Artistic creation is, naturally, a rich source for drama. Ballet companies, theatre troupes, orchestras and rock bands make good character ensembles. Filmmaking, despite the inherent self-reference, makes for great material: there are a lot of people engaged in a brutally challenging task, often bearing outrageous levels of ego, neuroses, ambition and wit. The solo arts are inherently more difficult; nothing can be duller than a film about a writer staring at a typewriter, or, even worse, a computer screen. At least painters have a canvas, and can literally create an image in front of our eyes, but a hundred minutes of staring at that, would be… well, like watching it dry.
Obviously, the artist needs to be dramatically engaged. Usually in this type of film, he or she is involved in an epic battle with the bottle, and often juggling multiple lovers. Pollack (2000) was good; so was Basquiat (1996). But Gaugin, or Gaugin Voyage De Tahiti as it is known in France, is not good. It is dramatically mort.
Gaugin gets sick of Paris; Gaugin goes to Tahiti; Gaugin paints. Except for a brief illness, he encounters such little drama in the tropics that the filmmakers have had to construct a love triangle for us to try and get excited by. It’s not exciting, not by anyone’s standards. There’s also a subplot – if it even qualifies for the word – involving a Tahitian student of Gaugin cheapening his talent by replicating statues to sell to white French colonialists, but it sounds more captivating than it is, which obviously isn’t saying much.

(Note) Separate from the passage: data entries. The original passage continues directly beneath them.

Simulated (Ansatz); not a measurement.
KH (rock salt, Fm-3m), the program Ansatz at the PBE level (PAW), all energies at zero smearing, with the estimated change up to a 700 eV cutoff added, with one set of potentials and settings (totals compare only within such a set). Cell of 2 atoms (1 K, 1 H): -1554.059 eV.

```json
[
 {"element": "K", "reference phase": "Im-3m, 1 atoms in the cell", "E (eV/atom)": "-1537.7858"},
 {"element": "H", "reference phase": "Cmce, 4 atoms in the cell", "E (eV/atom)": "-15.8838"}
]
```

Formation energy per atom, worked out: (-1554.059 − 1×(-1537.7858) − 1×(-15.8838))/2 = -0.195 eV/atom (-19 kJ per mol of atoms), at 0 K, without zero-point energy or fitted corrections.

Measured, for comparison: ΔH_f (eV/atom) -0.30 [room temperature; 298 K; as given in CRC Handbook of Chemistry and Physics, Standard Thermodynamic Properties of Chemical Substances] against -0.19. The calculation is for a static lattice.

Gaugin is painted – boom tish – as unsympathetic, leaving, as he does, his large family to go cavorting in paradise (which makes the love triangle even more insufferable). Why Vincent Cassel agreed to play him, other than for a trip to Tahiti, is imponderable. It can’t have been the script, which must have had a lot of empty white space. This is a truly boring movie, in which barely anything happens. Gaugin’s actual paintings have more drama, and more life.